Malware analysts can also analyze the malware and identify important information like strings and the URL with which the malware is communicating and implement necessary measures to prevent the malware from being executed. Thus, most of the malware is obfuscated by default.

Malware obfuscation techniques

There are many obfuscation techniques being used by malware writers. Some of them are basic, while others are advanced.

Let’s have a look at some of the basic malware techniques widely being used.

Exclusive OR (XOR)

XOR is the most commonly used technique for obfuscating any malware. Also, it is very simple to implement and can easily hide the malicious payload from getting detected.

XOR is a binary operation. It is denoted as ^. The Boolean table for XOR operation looks like this:

A B A^B

0 0 0

0 1 1

1 0 1

1 1 0

The following are the steps followed to obfuscate and de-obfuscate the code using the XOR technique:

Obfuscation

1) Attacker randomly picks one byte value. This value acts as the key.

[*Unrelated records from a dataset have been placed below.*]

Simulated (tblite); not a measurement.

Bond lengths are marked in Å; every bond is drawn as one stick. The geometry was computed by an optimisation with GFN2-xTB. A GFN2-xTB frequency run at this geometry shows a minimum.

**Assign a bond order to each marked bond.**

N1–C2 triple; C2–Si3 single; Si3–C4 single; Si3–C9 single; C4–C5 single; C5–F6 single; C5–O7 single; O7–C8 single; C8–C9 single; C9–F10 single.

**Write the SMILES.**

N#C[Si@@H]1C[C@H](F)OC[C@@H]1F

2) Possible key values range from 0-255 (decimal value).

3) Attackers encode and obfuscate the original code by iterating through every byte of data and XORing each and every byte with the key selected in step 1.

De-obfuscation

4) For de-obfuscation, we need to make use of the same key used for obfuscation.

5) Attacker repeats step 3 and iterates through every byte of data, XORing each and every byte with the key selected in step 1 to de-obfuscate the original obfuscated data.

Base64 encoding

Base64 is another simple malware obfuscation technique. There are only 64 characters in base64 encoding, hence the name. They are:

ABCDEFGHIJKLMNOPQRSTUVWXYZabcdefghijklmnopqrstuvwxyz0123456789+/=

The “=” character is used for padding.

In base64 encoding, the encoding function takes three characters and strings them with each other to obtain a 24-bit string. This string is broken into four chunks each of six bits, which is then translated into one of the base64 characters. Base64 is trivial to decode if it can be recognized.

ROT13

ROT13 is another malware obfuscation technique. It stands for Rotate 13.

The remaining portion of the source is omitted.